Rubinstein-Wienawski Chamber Concert: 2nd

Event Information

Venue(s):
Steinway Hall

Manager / Director:
Maurice Grau

Price: $1; $2 reserved seat

Event Type:
Chamber (includes Solo)

Record Information

Status:
Published

Last Updated:
22 January 2025

Performance Date(s) and Time(s)

13 Nov 1872, Evening

Performers and/or Works Performed

3)
aka Serenade Lied; Standchen; Leise flehen meine Lieder; Weary flowers their buds are closing
Composer(s): Schubert
Text Author: Rellstab
Participants:  Louise Liebhart
5)
aka Violet, The
Composer(s): Mozart
Participants:  Louise Liebhart

Citations

1)
Advertisement: New-York Times, 13 November 1872, 11.

Includes program.

2)
Review: New York Sun, 14 November 1872, 2.

“Rubinstein has shown in the chamber concerts given on Tuesday and Wednesday evenings another phase of his wonderful talent. The qualities that make a great pianist are not those that commonly make a good trio or quartette player. The soloist is all for himself—the player of concerted music must forget himself and remember his coadjutors. The one aims at self-display, the other must practice self-abnegation. Rubinstein thinks of his art and not of himself, and where the intent of the composer is to give prominence to some other instrument the piano gracefully takes the secondary position.

But it needs more than good players to make good chamber music. There should be a perfect accord in the understanding of the work performed, and every man should be in full sympathy not only with the composition, but with his fellow players, and should comprehend all their musical ways and habits. This comes only by constant association and long practice, and this the present organization has not had. Consequently, though the individual exellences of the performers are of the highest order, the result is not the best. The old Eisfeld quartette played better, and the Mason and Thomas quartette much better, though it had no such violinist as Wieniawski, and of course no such pianist as Rubinstein. Both Tuesday evening and last night the most admirable playing, in parts, was strangely contrasted with great blunders in other portions. In the Hummel septette, for example, on Tuesday, the horn player counted his time wrong in a repeated passage three several times, and last evening, in the fourth movement of the stringed quintette by Mendelssohn, the place was lost, and for a few minutes there was a painful scramble among the players until the matter was righted. This, of course, is fatal to the best chamber music, and is absolutely a necessary consequence of setting any four or five men to the task of playing long and difficult works without sufficient previous study and rehearsal. Nor under such circumstances can all that light and shade which are the life of chamber music be properly attended to. Nevertheless those who have heard Rubinstein, and Wieniawski, and Bergner, even under these disadvantages, have heard three men who have the capacity, under proper conditions, of giving the finest trio playing ever heard in this country. With all the drawbacks that we have mentioned, the present series of chamber concerts is one on no account to be missed by those who have any sympathy with the high and noble kind of music that is now being performed at them.”

3)
Review: New York Post, 14 November 1872, 2.

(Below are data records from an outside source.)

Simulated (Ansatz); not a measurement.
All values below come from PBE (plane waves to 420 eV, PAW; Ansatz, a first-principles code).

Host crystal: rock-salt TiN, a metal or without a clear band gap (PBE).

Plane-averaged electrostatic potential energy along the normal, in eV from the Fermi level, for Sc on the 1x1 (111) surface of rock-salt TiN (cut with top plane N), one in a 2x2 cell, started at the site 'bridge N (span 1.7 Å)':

“The second Rubinstein Chamber Concert, last evening at Steinway Hall, was the occasion of a great musical enjoyment to all who were present. The programme, which included none but the compositions of the most eminent names, rising in a sort of magnificent crescendo—Schumann, Schubert, Mendelssohn, Mozart and Beethoven—was rendered with the most exquisite delicacy of finish, and the trio especially, with which the performance was brought to a close, drew forth in the most wonderful manner the powers and capacities of the artists as it gave unspeakable delight to the audience. Our citizens in general, we fear, do not appreciate the rare privilege that is offered them in these Chamber Concerts, of hearing the finest pieces in the whole treasury of musical literature performed in a style that is absolutely perfect. Could the five composers whose airier and more graceful works were played last evening have come back to hear them so faithfully and deliciously presented, it would have been a richer reward to them than all the gold snuff-boxes and public ovations they received in their life-time.”